The search for the new Washington Football Team name continues, but president Jason Wright has already ruled out some fan-endorsed selections.
In his “weekly brief” announcement on the official team website Monday, Wright discussed how the team would not consider the fan-favorite “Warriors” suggestion as the new team name and logo, which will not have “linkage to Native American imagery.”
“One might look at this name as a natural, and even harmless transition considering that it does not necessarily or specifically carry a negative connotation,” Wright wrote. “But as we learned through our research and engagement with various groups, ‘context matters’ and that makes it a ‘slippery slope.’ Feedback from across communities we engaged clearly revealed deep-seated discomfort around Warriors, with the clear acknowledgment that it too closely aligns with Native American themes.
“Such an embrace of potentially Native-adjacent iconography and imagery would not represent a clear departure that many communities have so forcefully advocated for us to embrace, and that frankly, we set out to do when we started this process a year ago.”
The Warriors nickname became popular with fans online, and was widely chosen in a survey to season-ticket holders for new team names.
The Washington Football team removed its former logo and “Redskins” name last summer. According to Wright, the process of removal did not come down to fan approval levels, but rather “research revealing the psychological effects of Native American team names on American Indian and Alaska Native youth.”
Since then, the team has been looking for the right new name and logo, a process that remains ongoing. The team will continue to be recognized as the Washington Football Team in the 2021 season but plan on having its new name and logo by 2022.
Wright emphasized that the change in team name and logo were “the right thing to do.” Moving forward in the rebranding process, he emphasizes that Washington wants to continue its “inclusive process to listen to all voices” with a “particular emphasis to engaging, listening and learning from Native American leaders and individuals throughout the country.”

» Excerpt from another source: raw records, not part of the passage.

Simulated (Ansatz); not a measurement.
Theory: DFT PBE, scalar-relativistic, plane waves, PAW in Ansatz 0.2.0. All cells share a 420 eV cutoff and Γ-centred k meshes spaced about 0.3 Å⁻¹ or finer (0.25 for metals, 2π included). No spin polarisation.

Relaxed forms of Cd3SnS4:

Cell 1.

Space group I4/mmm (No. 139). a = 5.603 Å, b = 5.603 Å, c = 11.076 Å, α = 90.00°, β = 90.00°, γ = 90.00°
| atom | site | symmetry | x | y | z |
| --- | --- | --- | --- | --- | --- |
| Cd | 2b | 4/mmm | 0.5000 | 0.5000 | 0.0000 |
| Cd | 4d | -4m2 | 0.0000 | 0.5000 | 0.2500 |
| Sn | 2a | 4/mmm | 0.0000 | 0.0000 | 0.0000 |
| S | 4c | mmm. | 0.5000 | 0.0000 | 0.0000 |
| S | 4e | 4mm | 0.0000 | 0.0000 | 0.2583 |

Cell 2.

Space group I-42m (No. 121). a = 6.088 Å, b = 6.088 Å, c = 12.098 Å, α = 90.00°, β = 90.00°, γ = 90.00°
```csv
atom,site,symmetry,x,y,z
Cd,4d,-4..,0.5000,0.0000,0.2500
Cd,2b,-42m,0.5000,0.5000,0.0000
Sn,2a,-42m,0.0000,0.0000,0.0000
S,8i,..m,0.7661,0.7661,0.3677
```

“We have 89 years of history in this league and failing to acknowledge our past use of Native imagery in the consideration of the new name wouldn’t be mindful of the individuals and communities that were hurt by the previous name. We’ve made significant changes in our organization and our culture, and our new name must reflect these changes. To that end, we will choose an identity that unequivocally departs from any use of or approximate linkage to Native American imagery,” he wrote.